Floki.find/2 support for array of css_selectors?
aegatlin opened this issue · 1 comments
Hello,
First of all, thank you for making Floki, I love this tool! <3
I want to use Floki.find/2
to find elements of more than one css-selector value, and I'm not sure how, nor if I should.
The problem I'm trying to solve is selecting a "whitelist" of html elements for further processing. For example, Floki.find(html_node, ["p", "a", "pre"])
, and I get all the desired html elements back, in order. Do you have any thoughts on how I should/could approach this with Floki?
Notes
I saw that the type css_selector()
can take an array of type Floki.Selector.t()
:
Line 76 in a30a7b8
and I found it here when inspecting the code:
Lines 19 to 27 in f1f6fa5
but I couldn't understand how to use it, or if it would solve my problem, since I'm used to just passing in a string for my css_selector.

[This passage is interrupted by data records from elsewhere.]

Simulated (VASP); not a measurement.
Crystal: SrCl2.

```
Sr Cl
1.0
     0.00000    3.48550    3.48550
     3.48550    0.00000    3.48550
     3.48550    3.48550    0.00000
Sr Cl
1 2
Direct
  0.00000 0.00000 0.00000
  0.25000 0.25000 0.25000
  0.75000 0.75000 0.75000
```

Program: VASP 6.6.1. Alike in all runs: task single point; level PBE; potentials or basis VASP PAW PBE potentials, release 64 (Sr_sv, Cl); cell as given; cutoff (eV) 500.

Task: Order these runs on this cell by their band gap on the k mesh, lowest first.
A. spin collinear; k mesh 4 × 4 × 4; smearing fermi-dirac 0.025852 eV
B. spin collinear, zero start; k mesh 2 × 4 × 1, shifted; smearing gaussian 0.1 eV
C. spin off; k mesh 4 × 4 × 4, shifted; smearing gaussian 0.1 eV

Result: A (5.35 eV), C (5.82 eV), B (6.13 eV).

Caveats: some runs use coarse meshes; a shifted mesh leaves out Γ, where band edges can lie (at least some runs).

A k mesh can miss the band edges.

This next bit is probably not helpful, but, for context, here's some iex output of me trying to pass an array:
iex(7)> parsed_html |> Floki.find("a")
[
{"a", [{"href", "https://github.com/philss/floki"}], ["Github page"]},
{"a", [{"href", "https://hex.pm/packages/floki"}], ["Hex package"]}
]
iex(8)> parsed_html |> Floki.find(["a"])
** (FunctionClauseError) no function clause matching in Floki.Finder.get_matches/3
The following arguments were given to Floki.Finder.get_matches/3:
# 1
%Floki.HTMLTree{
node_ids: [13, 12, 11, 10, 9, 8, 7, 6, 5, 4, 3, 2, 1],
nodes: %{
1 => %Floki.HTMLTree.HTMLNode{
attributes: [],
children_nodes_ids: [2],
node_id: 1,
parent_node_id: nil,
type: "html"
},
2 => %Floki.HTMLTree.HTMLNode{
attributes: [],
children_nodes_ids: [12, 3],
node_id: 2,
parent_node_id: 1,
type: "body"
},
3 => %Floki.HTMLTree.HTMLNode{
attributes: [{"id", "content"}],
children_nodes_ids: [10, 8, 6, 4],
node_id: 3,
parent_node_id: 2,
type: "section"
},
4 => %Floki.HTMLTree.HTMLNode{
attributes: [{"class", "headline"}],
children_nodes_ids: [5],
node_id: 4,
parent_node_id: 3,
type: "p"
},
5 => %Floki.HTMLTree.Text{content: "Floki", node_id: 5, parent_node_id: 4},
6 => %Floki.HTMLTree.HTMLNode{
attributes: [{"class", "headline"}],
children_nodes_ids: '\a',
node_id: 6,
parent_node_id: 3,
type: "span"
},
7 => %Floki.HTMLTree.Text{
content: "Enables search using CSS selectors",
node_id: 7,
parent_node_id: 6
},
8 => %Floki.HTMLTree.HTMLNode{
attributes: [{"href", "https://github.com/philss/floki"}],
children_nodes_ids: '\t',
node_id: 8,
parent_node_id: 3,
type: "a"
},
9 => %Floki.HTMLTree.Text{
content: "Github page",
node_id: 9,
parent_node_id: 8
},
10 => %Floki.HTMLTree.HTMLNode{
attributes: [{"data-model", "user"}],
children_nodes_ids: '\v',
node_id: 10,
parent_node_id: 3,
type: "span"
},
11 => %Floki.HTMLTree.Text{
content: "philss",
node_id: 11,
parent_node_id: 10
},
12 => %Floki.HTMLTree.HTMLNode{
attributes: [{"href", "https://hex.pm/packages/floki"}],
children_nodes_ids: '\r',
node_id: 12,
parent_node_id: 2,
type: "a"
},
13 => %Floki.HTMLTree.Text{
content: "Hex package",
node_id: 13,
parent_node_id: 12
}
},
root_nodes_ids: [1]
}
# 2
%Floki.HTMLTree.HTMLNode{
attributes: [],
children_nodes_ids: [2],
node_id: 1,
parent_node_id: nil,
type: "html"
}
# 3
"a"
Attempted function clauses (showing 2 out of 2):
defp get_matches(tree, html_node, selector = %Floki.Selector{combinator: nil})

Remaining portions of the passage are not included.